In New York State, residents are used to seeing television commercials by lawyers promising to take on personal injury cases for free and only charge you if they win the case. It sounds like a great deal, but it is important to read the fine print on any of those types of offers and understand the real costs in filing a personal injury claim.
The arrangements you see on television are referred to as contingency arrangements. The lawyer only gets paid for their time if they win the case for you. On average, a contingency case would require you to give up around 33 percent of your compensation. It still sounds like a great deal until you realize that the contingency fee arrangement does not cover expenses.
Each personal injury law firm handles these situations differently, so it is a good idea for you to talk to several firms before you decide which one to work with. The 33 percent contingency fee covers the lawyer's time and allows the case to get started without you having to pay anything up front, but it often does not cover expenses.

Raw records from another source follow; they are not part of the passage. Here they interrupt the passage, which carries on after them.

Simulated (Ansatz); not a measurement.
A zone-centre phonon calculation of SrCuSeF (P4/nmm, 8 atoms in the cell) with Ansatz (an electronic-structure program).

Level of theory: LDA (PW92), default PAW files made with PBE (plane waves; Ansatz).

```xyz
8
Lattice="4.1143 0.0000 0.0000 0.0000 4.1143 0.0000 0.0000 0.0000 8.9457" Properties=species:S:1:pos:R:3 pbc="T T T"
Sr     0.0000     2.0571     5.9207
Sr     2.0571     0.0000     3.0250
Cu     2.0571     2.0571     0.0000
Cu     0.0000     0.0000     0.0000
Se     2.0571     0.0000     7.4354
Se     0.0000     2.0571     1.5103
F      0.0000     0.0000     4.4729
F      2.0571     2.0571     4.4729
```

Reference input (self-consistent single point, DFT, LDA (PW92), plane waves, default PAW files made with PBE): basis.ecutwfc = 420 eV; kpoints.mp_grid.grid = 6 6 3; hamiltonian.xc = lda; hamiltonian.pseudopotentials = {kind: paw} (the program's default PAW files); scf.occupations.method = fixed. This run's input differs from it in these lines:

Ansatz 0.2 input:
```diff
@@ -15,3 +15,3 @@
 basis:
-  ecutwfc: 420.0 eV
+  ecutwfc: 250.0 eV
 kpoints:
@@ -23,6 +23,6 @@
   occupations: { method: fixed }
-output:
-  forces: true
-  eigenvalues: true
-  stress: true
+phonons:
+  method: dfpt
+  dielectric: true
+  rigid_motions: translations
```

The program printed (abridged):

Expenses include court filing fees, expert testimony, and expenses associated with any travel the attorney has to do for your case. Before the attorney takes their 33 percent contingency fee, they will deduct their expenses from your settlement. If your settlement is $5,000.00 and the attorney has $1,000.00 in expenses, then the $1,000.00 gets subtracted from the $5,000.00 and the 33 percent comes out of the remaining $4,000.00. The contingency fee would be around $1,300.00, which leaves you $2,700.00.
It still sounds like a good deal, but what if the attorney does not get you any compensation? With some firms, you might be billed for the $1,000.00 and expected to pay it. This is why you should always be sure to get all of the fees the attorney is going to charge in writing before the case begins.
If your case is small, maybe a $1,000.00 settlement or less, and you feel you deserve more then you might be better off taking the insurance company to small claims court on your own. With smaller cases, you might wind up in debt to your attorney even if you win because of expenses and attorney fees.
What if the insurance company offers you a large settlement, but you feel it should be more? At this point you have to decide if attorney's expenses and fees are worth trying to take the insurance company to court. In the end, you could win but still wind up with considerably less than the original settlement. Sometimes it is best to look at a situation objectively and do the math to decide whether or not you should hire a lawyer.
In most cases, even with a contingency fee agreement, there is going to be some sort of cost associated with your personal injury claim. When you talk to personal injury lawyers about your case, you need to get all of their fees in writing and then decide whether or not hiring a lawyer is the best path for you to take.